The Autobiography model comes with a glass roof, a better stereo and bright xenon headlights, while the SVAutobiography trim gets a longer wheelbase, vented name heated front massage seats, sat nav, 4-zone climate control, and a digital TV.
The SVAutobiography Dynamic model rounds things off with a different finish to its front grille, bonnet and side vents. It also gets plush diamond-quilted leather on the seats.
Safety is excellent. As well as awarding it 5/5 for its crash-test, Euro NCAP also gave it the highest ever rating for pedestrian protection in this sector. Traction control and autonomous braking are included in the safety kit, as well as the usual plethora of airbags and electronic stability control.
Costs Of The Land Rover Range Rover Diesel Estate
Prices for the new car start out from £76,800 and rise to £167,280. For more information on our leasing deals, check out our page here.
In terms of its running costs, the car doesn’t fare too well – but who really expected it to? This is a luxury 4×4, so returns of 40.9mpg from the 3.0-litre diesel engine are par for the course. However, high emissions of 182g/km of CO2 might be more off-putting to greener buyers.
The bigger 4.4-litre SDV8 model fares even worse, returning just 33.6mpg economy and emitting 219g/km of CO2. That’s more than rivals.
There is a hybrid version available, which combines a diesel engine with an electric motor. It isn’t selling well, but returns a range-best 45.6mpg and emits 164g/km of CO2.
Pros and Cons Of The Land Rover Range Rover Diesel Estate
It’s astonishing that a 4.4-litre SV8 engine in such a large car could be this refined.
Top Notch Interior
The interior sparkles with luxury. But despite the wood veneers, leathers and metals, the real trick is that Land Rover have kept things rugged enough to please the die-hard off-roaders.
You Can Go Anywhere In It
In the true spirit of a British Bulldog, the new Range Rover is ready for anything.
It’s more expensive to run than rivals.
Bit Cramped In The Back
The four-seat option offers a bit more legroom, with the five-seater variant feeling a bit cramped in the rear.

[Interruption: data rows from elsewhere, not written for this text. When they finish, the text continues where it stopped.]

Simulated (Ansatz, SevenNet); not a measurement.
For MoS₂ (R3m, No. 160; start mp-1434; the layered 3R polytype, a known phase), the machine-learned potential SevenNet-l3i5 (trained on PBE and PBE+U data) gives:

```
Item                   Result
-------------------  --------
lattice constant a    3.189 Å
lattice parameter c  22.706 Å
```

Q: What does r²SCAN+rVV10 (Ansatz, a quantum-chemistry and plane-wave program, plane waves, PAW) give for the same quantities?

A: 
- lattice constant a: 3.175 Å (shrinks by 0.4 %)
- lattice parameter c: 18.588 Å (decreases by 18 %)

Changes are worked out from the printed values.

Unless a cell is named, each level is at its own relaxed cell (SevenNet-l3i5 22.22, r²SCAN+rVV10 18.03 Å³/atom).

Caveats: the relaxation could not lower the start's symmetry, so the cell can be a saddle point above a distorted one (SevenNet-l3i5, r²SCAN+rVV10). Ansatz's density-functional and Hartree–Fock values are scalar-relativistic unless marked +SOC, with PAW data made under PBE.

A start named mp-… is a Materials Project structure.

Land Rover Range Rover Diesel Estate vs Audi Q7 Diesel vs Mercedes GLS Diesel
Let’s see how the fares against its rivals in the comparison section of our 2017 Land Rover Range Rover Diesel Estate review.
Land Rover Range Rover Diesel Estate vs Audi Q7 Diesel
The new seven-seater Audi Q7 in some ways looks like an old-school Estate car. However, it’s chunkier, looks more powerful and aggressive – but will still be too fussily styled for some.
Despite its chunky looks, the Q7 is actually lighter than last time. It’s more agile, too, thanks to a brand new four-wheel-steering-system that comes as an optional extra. This allows you to turn your rear tyres by 2 degrees with your front wheels when moving at high speeds.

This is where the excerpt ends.